Description: Puerto Rico has endured 523 years of continuous and ongoing colonial rule: first under Spain, and, since 1898, as a possession of the United States. The island, an “unincorporated territory of the United States” has been plunged into a catastrophic debt crisis and a punitive program of austerity. It is widely regarded as the world’s oldest colony.

The Museum of the Old Colony is a work of conceptual art conceived by Pablo Delano. The exhibit gathers still photographs and moving images of Puerto Rico that reveal the visual logics of colonialism. This repertoire of images and subjects form a visual history of the political and cultural hegemony imposed by the United States on virtually all aspects of Puerto Rican life.

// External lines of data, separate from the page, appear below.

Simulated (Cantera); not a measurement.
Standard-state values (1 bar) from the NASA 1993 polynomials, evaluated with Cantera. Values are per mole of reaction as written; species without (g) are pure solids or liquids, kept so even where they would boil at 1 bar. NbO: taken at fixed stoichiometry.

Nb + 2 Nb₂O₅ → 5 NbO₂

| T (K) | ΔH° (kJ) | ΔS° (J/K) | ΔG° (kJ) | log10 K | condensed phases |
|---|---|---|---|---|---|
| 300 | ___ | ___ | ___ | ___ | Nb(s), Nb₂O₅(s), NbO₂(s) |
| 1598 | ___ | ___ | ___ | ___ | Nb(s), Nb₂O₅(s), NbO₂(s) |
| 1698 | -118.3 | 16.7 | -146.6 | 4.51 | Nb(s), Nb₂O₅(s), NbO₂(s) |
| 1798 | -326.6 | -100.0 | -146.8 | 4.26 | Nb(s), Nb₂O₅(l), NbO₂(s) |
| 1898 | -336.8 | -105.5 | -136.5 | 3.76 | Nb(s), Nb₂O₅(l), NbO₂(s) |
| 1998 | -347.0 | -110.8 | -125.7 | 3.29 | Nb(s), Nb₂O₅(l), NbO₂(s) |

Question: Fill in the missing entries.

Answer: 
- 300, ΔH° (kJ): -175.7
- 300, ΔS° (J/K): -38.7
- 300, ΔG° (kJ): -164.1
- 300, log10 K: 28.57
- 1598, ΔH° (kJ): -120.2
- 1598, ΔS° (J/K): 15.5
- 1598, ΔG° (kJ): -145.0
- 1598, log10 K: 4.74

The installation’s title and style ironically invoke traditional historical or anthropological museums, their use of ethnographic imagery, and their didactic text panels. The title also derives its name from a U.S. brand of soft drink named “Old Colony,” popular in Puerto Rico since the 1950s and still sold at island groceries and restaurants. The Museum of the Old Colony therefore references the subtle, the naturalized, and the pernicious forces of colonialism in Puerto Rico, its political economy, and its everyday life.

The Museum of the Old Colony is an intervention into Puerto Rican cultural history and political memory. It is also an intensely personal exercise by Delano to understand and come to terms with his own relationship with the island, where he was born in 1954.